Proof by induction: multiplication of two finite sets.

[whyme1010]

Homework Statement

prove by induction that if A and B are finite sets, A with n elements and B with m elements, then AxB has mn elements

Homework Equations

AxB is the Cartesian product. AxB={(a,b) such that a is an element of A and b is an element of B}

The Attempt at a Solution

normally, proof by induction involves one variable. here it includes two. I guess I could say that mn=nm and therefore proving it for n+1 is the same thing as proving it for m+1. Then any increase in m or n after that is just the same thing. But somehow I still feel this isn't really justifiable.

 

[STEMucator]

Homework Statement

prove by induction that if A and B are finite sets, A with n elements and B with m elements, then AxB has mn elements

Homework Equations

AxB is the Cartesian product. AxB={(a,b) such that a is an element of A and b is an element of B}

The Attempt at a Solution

normally, proof by induction involves one variable. here it includes two. I guess I could say that mn=nm and therefore proving it for n+1 is the same thing as proving it for m+1. Then any increase in m or n after that is just the same thing. But somehow I still feel this isn't really justifiable.

So induction has three steps. Where you assume the case n = 1, the induction assumption and then the proof for the n+1 case.

Case : n = 1 = m

Assume that A and B have one element in each corresponding set. Say A = {(a₀,b₀)} and B = {(c₀,d₀)} and go from here.

 

[whyme1010]

yeah, but how do I prove that if it is true for the n+1 case, it is also true for the m+1 case. and what if m+1 and n+1 are occurring at the same time?

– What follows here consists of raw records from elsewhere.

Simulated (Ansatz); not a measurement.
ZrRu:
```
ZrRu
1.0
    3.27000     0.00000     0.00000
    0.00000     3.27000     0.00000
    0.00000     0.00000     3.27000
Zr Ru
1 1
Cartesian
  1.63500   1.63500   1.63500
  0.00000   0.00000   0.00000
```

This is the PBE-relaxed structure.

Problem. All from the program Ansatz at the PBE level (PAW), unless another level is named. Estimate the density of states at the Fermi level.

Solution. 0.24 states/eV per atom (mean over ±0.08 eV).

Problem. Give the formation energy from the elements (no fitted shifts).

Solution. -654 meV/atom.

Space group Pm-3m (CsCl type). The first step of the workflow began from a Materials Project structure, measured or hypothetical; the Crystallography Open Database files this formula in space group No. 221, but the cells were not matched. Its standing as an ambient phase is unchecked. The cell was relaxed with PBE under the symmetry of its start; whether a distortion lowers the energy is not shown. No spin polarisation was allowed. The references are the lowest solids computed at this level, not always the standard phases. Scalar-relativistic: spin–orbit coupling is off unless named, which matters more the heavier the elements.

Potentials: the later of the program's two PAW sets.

I guess what I'm asking is, if I prove it true for the n+1 case (which is pretty easy), then how do I show that this means I can add one element to A and B as desired and the result mn would still be valid.

 

[STEMucator]

yeah, but how do I prove that if it is true for the n+1 case, it is also true for the m+1 case. and what if m+1 and n+1 are occurring at the same time?

I guess what I'm asking is, if I prove it true for the n+1 case (which is pretty easy), then how do I show that this means I can add one element to A and B as desired and the result mn would still be valid.

That's the beauty of induction. Imagine if you held the amount of elements in B constant the whole time. Would it change your outcome?

Remember that proving something n+1 times is sufficient when thinking about this.